Sad to see how the Right venerates Buckley even after he demonstrated his poor debate skills and ideological beliefs.
The right venerated Buckley because he was an effective apologist for the imperialistic (basically cold war) mindset which dominated American government during the cold war era.
The right continues to fault Noam because he can rather effectively counter the arguments of Buckley with his own take on what history meant and why it played out in the way it did, too.
Depending upon the (largely unspoken, but nevertheless critical) presuppositions which each listener starts out with, one will decide which player in the above debate is the "winner".
This was on Firing Line in the rearly 70s, wasn't it?
I think I saw this program when it was first broadcast.
FWIW I think Chomsky debates more honestly that Buckley does, but they are both world class debaters, without a doubt.
FWIW part II, I think the above debate is bearly relevant to today's news.
Sinc eht fall of the Soviet Union, the plan has changed considerable.
During the cold war the masters of the free world were all about defeating the superpower of the Soviet.
NOW, the masters of the free world are all about defeating the power of the American people. I say it that way because those masters have long controlled our government, but not our people.
But forty years of stripping the American people of their wealth through free trade has just about finished off any chance that the American people will ever wrest control of their own government back from the master class which dominate both our poltical parties.
I'm not sure that Chomsky has yet come to the realization yet, that the next victim of the new world order demands the end of American souvereignty, but that IS the plan and it seems to be going swimmingly.
Incidently, this world wide depression we are headed into does not SEEM TO BE part of their plan. In fact, I think this depression really is an unplanned unwelcomed outcome of that goofy notion that deregulation is a good thing, and nothing more than that
I could be wrong about that, of course, because these people are terrible clever and capable of thinking in long term ways that are difficult to fathom from the sidelines where I'm sitting.
But, were I developing a master plan to neuter the nation states, a world wide depression at this time would not have been part of my plan.

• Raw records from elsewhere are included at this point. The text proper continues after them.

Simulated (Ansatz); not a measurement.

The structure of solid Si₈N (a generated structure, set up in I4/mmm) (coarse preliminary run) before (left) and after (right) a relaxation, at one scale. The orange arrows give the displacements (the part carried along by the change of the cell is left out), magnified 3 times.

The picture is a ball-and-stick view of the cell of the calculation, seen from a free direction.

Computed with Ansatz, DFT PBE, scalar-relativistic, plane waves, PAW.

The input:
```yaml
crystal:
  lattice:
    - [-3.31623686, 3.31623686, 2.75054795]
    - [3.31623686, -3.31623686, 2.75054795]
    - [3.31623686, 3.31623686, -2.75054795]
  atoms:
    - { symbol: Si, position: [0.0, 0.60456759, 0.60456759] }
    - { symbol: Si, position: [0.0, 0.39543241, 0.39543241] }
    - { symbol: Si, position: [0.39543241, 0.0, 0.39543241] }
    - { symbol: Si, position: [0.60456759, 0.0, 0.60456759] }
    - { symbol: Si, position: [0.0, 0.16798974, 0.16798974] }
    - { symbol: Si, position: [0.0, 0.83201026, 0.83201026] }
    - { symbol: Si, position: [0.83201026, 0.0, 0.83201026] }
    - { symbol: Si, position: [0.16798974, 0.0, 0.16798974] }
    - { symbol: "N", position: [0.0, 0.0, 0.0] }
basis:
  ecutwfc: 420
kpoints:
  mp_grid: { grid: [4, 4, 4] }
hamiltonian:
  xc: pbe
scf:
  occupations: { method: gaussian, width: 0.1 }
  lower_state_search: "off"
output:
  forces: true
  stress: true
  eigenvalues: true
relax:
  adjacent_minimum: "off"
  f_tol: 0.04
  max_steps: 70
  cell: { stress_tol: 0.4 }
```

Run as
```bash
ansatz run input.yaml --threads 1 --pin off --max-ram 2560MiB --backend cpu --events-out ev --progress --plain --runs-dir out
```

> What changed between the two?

That world wide depression would come later -- much later.
I wouldn't create a world wide depression until the nation states were more firmly under the control of the international organizations.
THEN that world wide depression would starve about half the world's population, and give the masters that ever popular excuse that
"We didn't kill all those people...the invisible hand of the market did"
Hey, I'm not too paranoid or anything, am I?